How Birkenstock became a cultural staple
A deep dive on a brand that was never supposed to be fashion adjacent, but somehow made it happen seamlessly.
NOTE: While this piece is in partnership with Birkenstock, the framing in this article, along with the title and POV are mine; nothing was dictated by the brand.
I feel like there’s a version of every person’s style journey where they eventually come around to Birkenstock. Where, at some point, you put on a pair and realize, “oh, this is what a shoe is supposed to feel like.”
It’s one of those brands you discover through wearing, not through marketing. And once you get it, you kind of can’t go back.

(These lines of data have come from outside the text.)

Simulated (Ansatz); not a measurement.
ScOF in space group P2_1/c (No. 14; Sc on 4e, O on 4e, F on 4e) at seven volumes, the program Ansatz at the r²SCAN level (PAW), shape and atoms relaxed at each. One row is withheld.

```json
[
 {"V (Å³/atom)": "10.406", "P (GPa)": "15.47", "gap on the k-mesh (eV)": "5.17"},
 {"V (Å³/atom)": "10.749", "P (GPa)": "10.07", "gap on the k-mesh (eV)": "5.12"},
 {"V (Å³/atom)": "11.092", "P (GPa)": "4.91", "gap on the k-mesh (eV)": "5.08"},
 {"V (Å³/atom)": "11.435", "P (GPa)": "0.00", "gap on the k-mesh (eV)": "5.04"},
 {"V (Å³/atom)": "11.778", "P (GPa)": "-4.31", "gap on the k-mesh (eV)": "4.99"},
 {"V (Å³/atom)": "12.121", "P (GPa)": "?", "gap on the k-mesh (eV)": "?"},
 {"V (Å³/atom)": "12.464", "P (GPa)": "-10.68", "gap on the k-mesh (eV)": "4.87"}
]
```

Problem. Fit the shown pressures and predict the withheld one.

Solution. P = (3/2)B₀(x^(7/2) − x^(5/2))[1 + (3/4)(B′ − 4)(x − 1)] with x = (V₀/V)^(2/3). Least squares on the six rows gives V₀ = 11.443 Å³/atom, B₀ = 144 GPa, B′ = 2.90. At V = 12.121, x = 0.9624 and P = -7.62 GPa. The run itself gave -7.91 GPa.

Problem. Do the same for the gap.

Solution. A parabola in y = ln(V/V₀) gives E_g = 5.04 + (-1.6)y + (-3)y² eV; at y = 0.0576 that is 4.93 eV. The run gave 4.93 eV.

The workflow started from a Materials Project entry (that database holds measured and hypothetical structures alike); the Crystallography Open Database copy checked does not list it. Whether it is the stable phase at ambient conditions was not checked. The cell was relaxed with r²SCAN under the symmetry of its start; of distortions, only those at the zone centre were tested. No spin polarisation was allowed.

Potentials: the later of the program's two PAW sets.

They commissioned me to unpack the brand’s history, which is a fun full-circle moment for me, considering I’ve been wearing Birkies for well over a decade now, and the shape of my foot outlined in that cork footbed is a testament to just how loyal I’ve been.
But when I think about what keeps pulling me deeper into the brand, it goes far beyond how the product looks.
The foundation
The Birkenstock family has been making shoes since 1774, which is a flex in its own right.
That’s 250 years of studying how the human foot actually moves, but the real turning point came in 1902, when Konrad Birkenstock invented the first contoured, flexible footbed, essentially the blueprint for how we think about arch support and weight distribution today.
He literally coined the term “Fussbett,” which the rest of the industry adopted. The idea was to replicate walking barefoot on natural ground, sand, grass, and soil in a world increasingly covered in concrete and hard floors.
But what’s wild is that same footbed is still the foundation of the products they sell. They didn’t abandon it, outsource it, or license their brand elsewhere.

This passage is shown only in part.